Building from source

To build the CrateDB Prometheus Adapter from source, you need to have a working Go environment with a recent version of Golang installed.

Use the go tool to download and install the cratedb-prometheus-adapter executable into your GOPATH:

go get github.com/crate/cratedb-prometheus-adapter

Set up Sandbox

For working on the source code, it is advised to setup a development sandbox. To start things off, clone the repository and change into the newly checked out directory:

mkdir -pv ${GOPATH}/src/github.com/crate
cd ${GOPATH}/src/github.com/crate
git clone https://github.com/crate/cratedb-prometheus-adapter.git
cd cratedb-prometheus-adapter

To simply run the adapter, invoke:

go run .

To print a default configuration to stdout, use:

go run . -config.make

To build the cratedb-prometheus-adapter executable, run:

go build

Unit tests

To run the test suite, execute:

go test -v

For running the linter, invoke:

gofmt -l -d .

To format the files, according to what the linter says, run:

gofmt -w .

Integration tests

Run CrateDB and Prometheus:

docker compose --file tests/docker-compose.yaml up

Set up Python sandbox:

python3 -m venv .venv
source .venv/bin/activate
pip install -r requirements-test.txt

Run integration tests:

pytest

Sandbox Deployment

You can also use a Docker Compose service definition to run both CrateDB and Prometheus on your workstation, for evaluation and testing purposes.

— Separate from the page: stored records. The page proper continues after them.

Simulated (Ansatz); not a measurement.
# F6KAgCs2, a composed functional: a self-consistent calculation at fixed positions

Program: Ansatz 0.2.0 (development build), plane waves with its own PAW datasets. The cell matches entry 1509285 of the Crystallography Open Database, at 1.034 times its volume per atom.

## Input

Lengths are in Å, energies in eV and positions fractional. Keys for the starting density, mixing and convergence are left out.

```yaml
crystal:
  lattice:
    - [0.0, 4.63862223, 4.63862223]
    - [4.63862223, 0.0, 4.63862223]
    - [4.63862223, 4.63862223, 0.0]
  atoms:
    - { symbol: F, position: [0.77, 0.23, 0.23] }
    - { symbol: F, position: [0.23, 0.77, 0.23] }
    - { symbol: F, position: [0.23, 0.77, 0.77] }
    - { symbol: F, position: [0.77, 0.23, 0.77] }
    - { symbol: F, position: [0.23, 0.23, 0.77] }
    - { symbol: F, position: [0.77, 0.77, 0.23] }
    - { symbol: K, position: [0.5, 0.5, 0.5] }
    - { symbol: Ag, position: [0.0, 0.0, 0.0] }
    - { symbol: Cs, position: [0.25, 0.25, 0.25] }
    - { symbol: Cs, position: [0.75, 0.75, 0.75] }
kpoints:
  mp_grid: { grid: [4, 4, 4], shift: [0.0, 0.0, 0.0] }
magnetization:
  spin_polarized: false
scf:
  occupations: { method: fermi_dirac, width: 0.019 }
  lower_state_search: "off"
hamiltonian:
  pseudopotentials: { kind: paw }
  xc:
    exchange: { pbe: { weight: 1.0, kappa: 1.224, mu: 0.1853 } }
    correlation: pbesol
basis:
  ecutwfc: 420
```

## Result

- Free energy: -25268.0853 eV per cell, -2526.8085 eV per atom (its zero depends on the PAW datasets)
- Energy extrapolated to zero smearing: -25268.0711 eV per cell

The setup will sample metrics each five seconds, for both prometheus and cratedb collection jobs:

docker compose --file sandbox/docker-compose.yaml up

Note

Please note that the Docker Compose configuration for the integration testing harness is not suitable for regular operations, because it uses a very high sampling rate. As such, it will significantly consume disk space when it is run for a longer time.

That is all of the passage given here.